How To Ignore People
My whole life i have had to answer to other people. It's expected of everyone in a civilized society. Hello, I'm a savage, hardly civilized, yet that's where i was born and raised. And they found the perfect place for my kind. A place where i am always accountable to other men, where they still ask me questions and expect answers. I understand that people dont like to be ignored, that they take it as a sign of disrespect. In a civilized society, this may lead to hurt feelings or harsh words exchanged. On the more savage fringes of that society, and especially outside its protection, violence follows. To not answer a hey buddy how ya doin can get your fucking head chopped off and your food taken. Personally, i dont give a fuck about any of it. I still ignore people, even when they are right in my face wielding a machete. I calmly explain to them that its nothing against you, and i wish you wouldn't take it personal. Its just that sometimes, I'm not here. And you are interrupting my reverie, so please leave me alone. Sometimes they do leave me alone. Sometimes i take the machete and chop off their head. Either way, they leave me alone. If i do respond to you then you can assume that i give a fuck about you. You're welcome. I am an asshole, but i warn everybody when i meet them. You've been warned. So if you ask me if I'm ok, or what's wrong, or some other fucking stupid question that i have to come back to reality to answer and i dont answer or i stay away, just know that this is me. If you wanna fight me, see me behind the line. Bullets dont work here haha but I'm really good with a knife. Even better with two.

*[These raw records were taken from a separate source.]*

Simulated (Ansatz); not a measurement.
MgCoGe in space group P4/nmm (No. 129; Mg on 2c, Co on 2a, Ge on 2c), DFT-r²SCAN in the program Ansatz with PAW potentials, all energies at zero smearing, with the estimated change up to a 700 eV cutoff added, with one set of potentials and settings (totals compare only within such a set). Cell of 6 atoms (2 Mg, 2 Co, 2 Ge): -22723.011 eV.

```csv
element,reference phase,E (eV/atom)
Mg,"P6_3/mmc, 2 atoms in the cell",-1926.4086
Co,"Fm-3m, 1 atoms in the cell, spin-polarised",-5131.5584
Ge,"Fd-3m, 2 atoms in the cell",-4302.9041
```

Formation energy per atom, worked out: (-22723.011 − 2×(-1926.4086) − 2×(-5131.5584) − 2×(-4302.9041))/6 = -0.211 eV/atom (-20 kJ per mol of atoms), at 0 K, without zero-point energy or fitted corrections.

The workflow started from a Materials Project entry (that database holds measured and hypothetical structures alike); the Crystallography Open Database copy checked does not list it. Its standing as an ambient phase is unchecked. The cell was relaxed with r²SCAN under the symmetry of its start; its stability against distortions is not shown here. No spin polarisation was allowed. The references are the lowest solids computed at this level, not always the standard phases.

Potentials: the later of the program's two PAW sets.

Sometimes i wish i could go days, weeks even, without talking to another human. I know i could do it for the rest of my life and be ok. Truth is, i dont think i am even capable of loving anything anymore. All the hate, anger, lies, deceit, violence, and death led me to a crossroads in my life. And i went what i thought was the right way for me. I still do. But something is pulling me back in the direction that i came from. That old familiar place where love is not just a word, but something i can actually feel. And where hate isn't just a word, but the motivation for me to hurt people.So now im back at that crossroads and i take a few steps to the right, backtrack, and take a few steps to the left. I repeat this pattern over and over. And people wonder why i dont want to answer questions and talk or pretend to be friends. Im trying to figure out how to bring these two roads together. That has proved impossible, as it's one or the other. Its something i struggle with inside every day, but rarely talk about. I only have two people i can talk to about real shit. One has his own problems and the other has this curse of falling in love with me. He understands because he lives with me and sees the same struggle in me that we both go through every day. She knows some of it, but she doesn't live it with me. She has never seen the anger and frustration clearly visible on my face every day when i wake up in this hell. But because he does, it makes me want to talk to him even less. Only she would understand that! Its like the more you care or the harder you try, the more i push you away. Its one of the few things about myself that i have never been able to change. I realize now that i dont want to change it then. Makes sense, right? She doesn't understand why i want to sleep outside, but she'll learn to deal with it. I will never sleep in another person's house again. I would rather sleep in the woods. And when i die, i want it to be far away from civilization. Way out in the wilderness. And i want my body to either rot into the ground and fertilize new plants, or for animals to eat my flesh. I refuse to be buried in a box or have my people waste money to cremate me and hold onto my ashes. Let me go. Let me be free. I'll be back. I may go far and for long, but i will always come back. Just know that im gonna sleep in the backyard in a hammock. And a fire in the winter. Thats the best you're gonna get. Oh, and you have to rub my back before i go to sleep.